Or, revileth, to wit, wilfully, maliciously, obstinately, against all admonition, by comparing Deuteronomy 21:18.
With a stone, or any other instrument fit for such a mischievous purpose. A usual synecdoche.
The loss of his time, i.e. of the profit which he could or commonly did make of his time in the way of his calling.
Cause him to be thoroughly healed, i.e. pay the charges of the cure.
His servant, namely, a stranger; for an Israelite was to be better used. See Leviticus 25:39,Leviticus 25:40, &c.
With a rod; a fit and usual instrument for correction, whereby it is implied, that if he killed him with a sword, or any such weapon, he was to die for it.
Under his hand, i.e. whilst the master is correcting him.
He shall be surely punished; not with death, for then it would have been said so, as it is before and after; but as the magistrate or judge shall think fit, according to the diversity of circumstances; and therefore no particular punishment is set down.
i.e. His possession bought with his money; and therefore,
1. Had a power to chastise him according to his demerit, which might be very great.
2. Is sufficiently punished with his own loss.
3. May be presumed not to have done this purposely and maliciously.

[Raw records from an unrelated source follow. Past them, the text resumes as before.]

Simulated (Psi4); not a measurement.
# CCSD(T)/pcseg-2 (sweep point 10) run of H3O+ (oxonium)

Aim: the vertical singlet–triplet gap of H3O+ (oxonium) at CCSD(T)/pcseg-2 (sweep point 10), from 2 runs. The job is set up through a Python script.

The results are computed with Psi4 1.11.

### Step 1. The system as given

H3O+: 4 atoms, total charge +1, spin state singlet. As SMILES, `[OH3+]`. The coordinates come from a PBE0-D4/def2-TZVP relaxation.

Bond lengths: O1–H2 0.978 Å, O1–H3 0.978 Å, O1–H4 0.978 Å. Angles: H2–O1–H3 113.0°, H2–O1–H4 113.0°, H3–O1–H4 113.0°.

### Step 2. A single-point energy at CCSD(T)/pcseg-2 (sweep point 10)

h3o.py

A woman with child, to wit, the wife of the other person, who interposed herself to succour her husband.
No mischief follow, neither to the woman nor child; for it is generally so as to reach both, in case the abortive had life in it.
The husband shall impose the fine, and if it be unreasonable, the judges shall have a power to moderate it.
Any mischief; either to the mother or to the child, whether it be death, or any maim or mischief.
shall give life for life?
Answ. Not the private person, which would have introduced infinite mischiefs and confusions, but the magistrate; for these laws are given to Moses, and the execution of these things was committed to Moses, and others under him.
This is called the law of retaliation, and from hence the heathen lawgivers took it and put it into their laws. But though this might sometimes be practised in the letter, yet it was not necessarily to be understood and executed so; as may appear,
1. By the impossibility of the just execution of it in many cases, as when a man that had but one eye or hand was to lose the other, which to him was a far greater mischief than what he did to his neighbour, whom he deprived but of one of his eyes or hands. And this is a sure and righteous rule, Punishments may be less, but never should be greater than the fault. And how could a wound be made neither bigger nor less than that which he inflicted?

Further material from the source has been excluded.